When D got engaged, we assumed we would pay for everything and graciously accept any offer to split costs. We ended up paying for everything. That was fine. The bride and groom made the decisions on what they wanted ( basically they wanted good food , but not fancy, open bar, good music and everyone to have a good time). The groom’s family are from another country and culture and there were nods to that culture in things like the music, etc.
Bride and groom chose to have no parents names listed on the invitation and have both bride and groom escorted down the aisle by both of their respective parents.
I have attended many weddings. I know that financially the families have been all over the proverbial map. But when I attend a wedding it never crosses my mind as to who paid and how much.
Among my circle of friends and relatives, this will be highly inappropriate. If someone can’t afford a big affair, then have a backyard BBQ which will be fine. Do whatever you can afford and if the other side offers to contribute, then accept but we would never ask.
Once again, we are on the same page. I came back on here to say that OP has some familiarity with the future in-laws and is letting that color her thinking (the story about how “the older son had a very small wedding and I know it made them sad to have a very limited number of guests.”). Sometimes a little knowledge is a dangerous thing that leads to overthinking, which is why I say be honest and clear and assume good intentions. We all do things differently, and you can’t control how they receive what you say or what they think. It’s nice to consider their feelings.
We had some of our parents’ friends (NOT family friends) at our wedding that were only invited at our parents’ insistence. It felt weird to us but they were footing the bill so we didn’t protest. I felt like I was on display to others for my mother’s benefit for much of my childhood, so I’ll admit I have a chip on my shoulder about this. Even if we end up paying for our kids’ weddings, I can’t imagine telling them who to invite. But that’s just me and I understand people are different.
I know I’ve touched on this before but I guess it bears repeating
When my children were younger, when we talking about their life plans, what we would pay for (college), what we didn’t feel obliged to (house down payment, weddings) everyone was on board. We will fully fund your college, your choice, afterwards you were on your own. Any graduate school, your dime. Cars, you. Saving for retirement, that’s on you. Wedding, you will be debt free, will have a good job, it’s your choice.
Who wouldn’t agree with a fully paid for college education? We thought it was a great idea
What I didn’t understand, what my husband had no idea about. Is that our children married another person. One with their own ideas of what parents would pay for and their own ideas about weddings. And that family had a different view, different financial circumstances.
One of my kids married someone who has mid 6 figures of debt. But the parents wanted to pay for the wedding. Bought them a car. Paid for their cell phone service. My kid didn’t have any student loan debt, bought their own car and paid for their own cell phone.
What do we do now? Tried to be resolute with what our kid and we agreed on.
Didn’t work very well. Still a bit worn out about all of that. Paid for things we weren’t on board with but decided that peace and getting along is better than conviction.

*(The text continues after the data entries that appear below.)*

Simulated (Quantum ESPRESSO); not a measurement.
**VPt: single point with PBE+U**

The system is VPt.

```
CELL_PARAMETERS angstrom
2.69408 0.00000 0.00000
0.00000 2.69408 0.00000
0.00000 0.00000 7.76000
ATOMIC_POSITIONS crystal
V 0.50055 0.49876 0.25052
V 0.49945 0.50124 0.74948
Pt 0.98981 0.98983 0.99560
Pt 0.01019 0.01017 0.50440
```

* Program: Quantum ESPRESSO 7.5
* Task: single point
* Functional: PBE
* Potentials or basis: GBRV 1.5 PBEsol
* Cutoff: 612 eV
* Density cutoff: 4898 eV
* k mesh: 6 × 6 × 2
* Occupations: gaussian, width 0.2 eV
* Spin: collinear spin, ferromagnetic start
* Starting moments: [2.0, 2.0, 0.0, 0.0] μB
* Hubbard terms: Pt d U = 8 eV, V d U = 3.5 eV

For our side of the guest list, I gave them a “must invite” list (my parents, FIL, my aunt and I’m willing to pay extra if needed for them. S2/DFIL2 are already in the wedding), a “I really hope you can invite list” (our siblings/nieces/nephews), and a “it would be nice to have, but there’s no pressure if there’s no room list (a few friends who have known them from birth).
The wedding is relatively small but not tiny. Maybe 60-100? I’m not sure. But I see it as it’s their party to invite who they want. And as an aside. Most people we know from our city wouldn’t drive the 5 hours to the wedding. It’s not done here.
For what it’s worth, they were nearly adults when they started that college road on your dollar and they are adults when their wedding and spouse comes. That was a fine plan for your family and the spouse comes with their own family plan - adults ( who are marrying) should realize it’s not a competition and the offer you put on the table was very very generous.
I guess I’m a bit salty that saddling your child with crippling debt is fine. Because the important thing is having top billing on the wedding invitation!
In no way am I saying that this is anyone else’s reality. Just mine.
Hugs to you. What an amazing start to your kids adult life. For the record, spouse and I paid off the last undergrad loan on our fifth wedding anniversary…we celebrated by grilling hot dogs on the burnt prommissary note carbons. (Remember those? The loan coupon books had carbon copies!).
No regrets for us… But you did your kids a solid that may take time to fully appreciate…
When I got married we paid for our own wedding. We asked both parents for guest lists. We trimmed them. My mother was very upset that I chose not to invite the neighbors and her friends (I didn’t invite my in-laws neighbors or friends either so it was fair in my opinion). But it was our party and our money. It was also very simple back then, a ceremony in a church and a reception afterwards (ended up at exactly 100 people) - no welcome party, no rehearsal or rehearsal party, no after party, and no breakfast the next day. There were a few out of town guests (who I invited fully expecting them not to come but they did). I think one couple stayed at my in-laws house and I don’t know where the other family stayed (there was no hotel package involved).
I think my in-laws did not realize that my parents were not footing any of the bill until right before the wedding. Both sets of parents gave us cash gifts.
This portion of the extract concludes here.